During Tesla’s earnings conference call, the one that didn’t go so well, CEO Elon Musk spent some time explaining the company’s strategy to bring Model Y into production. He even went so far to set a date for the electric CUV, saying it would introduce a “a manufacturing revolution” within the next two years.
Wait, wasn’t the buzz that the modestly sized Model Y would be entering in production in 2019? According to Musk, it was not. But we know suppliers were accepting preliminary bids for contracts with the automaker already and it was reported that Tesla had said a November 2019 production date was “possible.” Pushing it ahead a few months, isn’t a big issue, especially since it hadn’t made an official announcement. But Musk said that was never the deal, saying that Tesla intends to commence assembly on the crossover in 2020.
He also corrected the assumption suppliers had made that the Model Y will be built at it’s Fremont factory, in California. Instead, the company said it would be announcing a brand-new factory location before the end of this year.
The vehicle should be among the first to abandon the 12-volt architecture for in-car electronics, which is intended to reduce the amount of wiring required, and may come on a totally new platform. That last bit came as a huge surprise last year because practically everyone thought the Model Y would just be a lifted version of the Model 3.
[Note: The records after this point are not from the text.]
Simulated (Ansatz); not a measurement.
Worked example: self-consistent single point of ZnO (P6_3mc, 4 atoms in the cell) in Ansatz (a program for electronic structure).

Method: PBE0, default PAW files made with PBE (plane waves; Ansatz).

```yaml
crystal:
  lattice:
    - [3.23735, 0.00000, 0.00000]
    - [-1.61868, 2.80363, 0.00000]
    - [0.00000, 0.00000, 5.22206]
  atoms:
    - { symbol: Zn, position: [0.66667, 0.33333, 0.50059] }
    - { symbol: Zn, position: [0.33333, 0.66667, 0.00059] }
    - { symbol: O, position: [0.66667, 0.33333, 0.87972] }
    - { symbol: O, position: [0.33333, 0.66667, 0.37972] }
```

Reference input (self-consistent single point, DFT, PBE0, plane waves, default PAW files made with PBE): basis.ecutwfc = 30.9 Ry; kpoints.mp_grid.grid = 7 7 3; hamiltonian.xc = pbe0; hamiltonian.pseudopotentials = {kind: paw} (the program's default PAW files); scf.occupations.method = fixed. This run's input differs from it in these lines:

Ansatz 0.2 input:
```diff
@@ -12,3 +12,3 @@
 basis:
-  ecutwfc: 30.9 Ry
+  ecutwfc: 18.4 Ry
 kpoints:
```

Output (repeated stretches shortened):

Of course, we were surprised again when Musk later said Tesla would probably go back to using the Model 3 platform to get the crossover to market more quickly. However, since it’ll be built at a new factory, we don’t know what to expect anymore.
To be honest, Tesla’s pretty … fluid when it comes to deadlines and promises. It’s a brand that really likes to keep us guessing and suddenly come forward with something huge. We’ve no reason to doubt that the company won’t build the Model Y in 2020. But if Musk says assembly will start in April, we won’t be shocked if the actual date is closer to August.